Archikulture Digest
Sweat

Sweat

The spray paint is on the wall: this old school manufacture is going away. Three generations worked at this Pennsylvania plant, and now it’s dying. The jobs were good while they lasted: we’re talking high pay, long hours union job that dominated the American heartland from the rise of Henry Ford until the collapse of the America Dream. Three women work the line, but one might make management even as they distrust their white-collar bosses who rarely see the manufacturing line. Strikes come, strikes go, but the plant continues, and the implicit implication is that it will always be there, and always pay a good wage. Clearly, these factory workers have not been reading the news. When the plant busts the union, families are torn apart and the down nearly demolished. Even the bar threatens to close.

On stage we see the stereotypes of the working class: the good old gals that act tough but need the money dominate, but then there are the young men debating a life of factory work that won’t last, or just hanging out and drinking beer, because what else is there. But some options appear, the ambitious Cynthia (Clark) jumps the corporate cage match and gets a white-collar job but loses her comrades on the line. And most sinister are the suits running the company. One weekend they sneak into their own plant and move half of it to Mexico. Concessions are demanded, or else the rest of the place goes even farther away.

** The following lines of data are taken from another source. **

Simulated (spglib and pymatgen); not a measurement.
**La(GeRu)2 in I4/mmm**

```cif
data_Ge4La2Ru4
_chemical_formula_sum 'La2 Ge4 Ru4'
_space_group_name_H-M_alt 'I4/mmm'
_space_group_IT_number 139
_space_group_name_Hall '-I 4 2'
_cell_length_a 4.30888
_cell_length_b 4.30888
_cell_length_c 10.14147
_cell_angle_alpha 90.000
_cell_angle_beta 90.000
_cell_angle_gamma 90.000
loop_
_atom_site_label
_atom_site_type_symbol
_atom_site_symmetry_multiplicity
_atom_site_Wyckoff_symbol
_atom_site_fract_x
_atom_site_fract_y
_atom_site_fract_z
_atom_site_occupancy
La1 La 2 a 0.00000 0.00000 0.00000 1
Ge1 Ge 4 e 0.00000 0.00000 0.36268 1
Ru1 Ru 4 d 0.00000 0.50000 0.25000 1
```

While I can’t quite smell the stale beer, the bar set looks authentic and the people populating them actual working class. I was impressed with Jason (Ethan Rich). He bounces between good old boy and a neo-Nazi thug in training and he changes his fake tattoos three times in the show. Bartender Stan (Jeffery Allen Sneed) offers us the dark side of life in this factory town; he hurt his foot in an industrial accident and tends a rapidly shrinking bar. There also a fine set of performances between the union women and their de facto leader Tracey (Hubert), they see the fight as “Us vs. Them,) not realizing Them can find another Us anytime they want. Fake CNN news updates move us forward in time, but they jar as the Regan Revolution drives America straight into the George Bush II depression. We skate on similarly thin ice today, and slogans won’t change the fact that automation is here to stay and even if the factories remain, they need way fewer and better trained hands. These people were a bit more fortunate than those that went way before them, they got a few more years of paychecks.